Boosting to Uniformity

In physical applications frequently we need to achieve uniformity of predictions along some features. For instance, when testing the existence of new particle, we need classifier to be uniform in background along the mass (otherwise one can get false discovery due to peaking background).

This notebook contains some comparison of classifiers. The target is to obtain flat effiency in signal (without significally loosing quality of classification) in Dalitz features.

The classifiers compared are

plain GradientBoosting
uBoost
gradient boosting with knn-Ada loss (UGB+knnAda)
gradient boosting with FlatnessLoss (UGB+FlatnessLoss)

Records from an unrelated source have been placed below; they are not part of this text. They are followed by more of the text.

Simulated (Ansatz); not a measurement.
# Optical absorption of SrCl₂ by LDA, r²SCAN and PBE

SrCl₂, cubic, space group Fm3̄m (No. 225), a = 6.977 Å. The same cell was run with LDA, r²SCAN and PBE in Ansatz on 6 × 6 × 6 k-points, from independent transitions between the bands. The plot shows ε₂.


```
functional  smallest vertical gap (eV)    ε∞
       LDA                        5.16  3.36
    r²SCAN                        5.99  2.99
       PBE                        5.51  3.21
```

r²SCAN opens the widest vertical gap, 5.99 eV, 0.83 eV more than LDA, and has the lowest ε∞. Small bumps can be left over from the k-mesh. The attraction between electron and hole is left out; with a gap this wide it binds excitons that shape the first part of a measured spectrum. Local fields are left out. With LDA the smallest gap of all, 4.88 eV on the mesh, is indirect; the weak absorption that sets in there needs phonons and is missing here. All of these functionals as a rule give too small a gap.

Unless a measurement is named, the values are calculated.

We use dataset from paper about uBoost for demonstration purposes. We have plenty of data here, so results are quite stable



In [1]:

    
# downloading data
!wget -O ../data/dalitzdata.root -nc https://github.com/arogozhnikov/hep_ml/blob/data/data_to_download/dalitzdata.root?raw=true









    



Файл «../data/dalitzdata.root» уже существует; не загружается.



In [2]:

    
%pylab inline









    



Populating the interactive namespace from numpy and matplotlib



In [3]:

    
import pandas, numpy
from sklearn.cross_validation import train_test_split
from sklearn.tree import DecisionTreeClassifier
from sklearn.ensemble import GradientBoostingClassifier
# this wrapper makes it possible to train on subset of features
from rep.estimators import SklearnClassifier

from hep_ml.commonutils import train_test_split
from hep_ml import uboost, gradientboosting as ugb, losses

Loading data



In [4]:

    
import root_numpy
used_columns = ["Y1", "Y2", "Y3", "M2AB", "M2AC"]
data = pandas.DataFrame(root_numpy.root2array('../data/dalitzdata.root', treename='tree'))
labels = data['labels']
data = data.drop('labels', axis=1)

Distribution of events in different files in the Dalitz features

As we can see, the background is distributed mostly in the corners of Dalitz plot,
and for traditional classifiers this results in poor effieciency of signal in the corners.



In [5]:

    
def plot_distribution(data_frame, var_name1='M2AB', var_name2='M2AC', bins=40):
    """The function to plot 2D distribution histograms"""
    pylab.hist2d(data_frame[var_name1], data_frame[var_name2], bins = 40, cmap=cm.Blues)
    pylab.xlabel(var_name1)
    pylab.ylabel(var_name2)
    pylab.colorbar()

pylab.figure(figsize=(12, 6))
subplot(1, 2, 1), pylab.title("signal"),       plot_distribution(data[labels==1])
subplot(1, 2, 2), pylab.title("background"),   plot_distribution(data[labels==0])
pass

Preparation of train/test datasets



In [6]:

    
trainX, testX, trainY, testY = train_test_split(data, labels, random_state=42)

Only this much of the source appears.